The word ‘than’ is known as to compare with something, such as, the ball is bigger than the hand, the swimming pool is smaller than the living room, the cup is taller than the mug and etc.
There are two types of articles in English which are called the definite and indefinite articles. When to use these articles would highly depend on who or what you are referring to in the speech or a sentence. Indefinite articles are a and an, and the rules attached to it are simple. ‘A’ is used when the noun is represented by a consonant, for example, a cup, a spoon etc. Whilst, ‘an’ is used when the noun begins with the vowel ‘a,e’I,o’u’, for example, an ant, an elephant, an igloo, an orange, an umbrella and etc. However, the word ‘unicorn’ will be represented with ‘a’ unicorn rather than ‘an’ unicorn. Reason being, the word has a ‘yoo’ sound rather to a ‘u’ sound.
Verbs are classified to two main categories, such as action verbs and state verbs. These verbs are either transitive or intransitive verbs. Transitivity verb is an action verb that expresses a doable activity such as, walk, kick, write, clean and etc. This verb is to be represented by something or someone who receives the action of the verb. Intransitive verb is a verb that cannot be followed directly by an object, for example, glow, shine, sparkle, fall, arrive, sleep, speak and etc.
Adverbs add meaning to the information or meaning to the action and they are divided to five main types, manner, place, time, degree and frequency. To form an adverb, we must add -ly to the back of the word such as slow to slowly, quick to quickly and etc. To form a sentence for example, we would need to add -ly, as such, Brandon bought the television recently. Note the word ‘recent’ has been changed to ‘recently’.

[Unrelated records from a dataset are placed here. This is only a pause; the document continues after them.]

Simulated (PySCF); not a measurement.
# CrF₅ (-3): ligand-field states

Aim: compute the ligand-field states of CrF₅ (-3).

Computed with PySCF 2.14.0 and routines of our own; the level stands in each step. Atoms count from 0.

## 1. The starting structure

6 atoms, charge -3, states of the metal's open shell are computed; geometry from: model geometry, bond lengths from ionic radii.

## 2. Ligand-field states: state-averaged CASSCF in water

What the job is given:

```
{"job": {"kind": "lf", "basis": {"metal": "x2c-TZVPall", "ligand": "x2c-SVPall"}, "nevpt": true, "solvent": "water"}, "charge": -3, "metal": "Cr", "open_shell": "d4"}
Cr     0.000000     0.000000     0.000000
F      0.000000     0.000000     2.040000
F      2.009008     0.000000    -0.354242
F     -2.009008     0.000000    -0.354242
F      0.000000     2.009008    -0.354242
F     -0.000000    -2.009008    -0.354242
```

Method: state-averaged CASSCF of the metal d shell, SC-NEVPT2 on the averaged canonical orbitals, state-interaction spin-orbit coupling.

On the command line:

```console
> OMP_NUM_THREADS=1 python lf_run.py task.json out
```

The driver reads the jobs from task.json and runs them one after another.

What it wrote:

A gerund is the -ing form of a verb, for example, drink to drinking and to use a gerund in a sentence, the verb is to be added an ‘-ing’. For example, Susan is drinking the tea, James and Brandon are playing outside, Mother is buying some tomatoes for lunch and etc. Note the words drinking, playing and buying are derived from the verbs, drink, play and buy.
Prepositions show the relationship between a noun and a pronoun and some other word in a sentence and conjunctions join words to the group such as, and, or, either, nor, etc.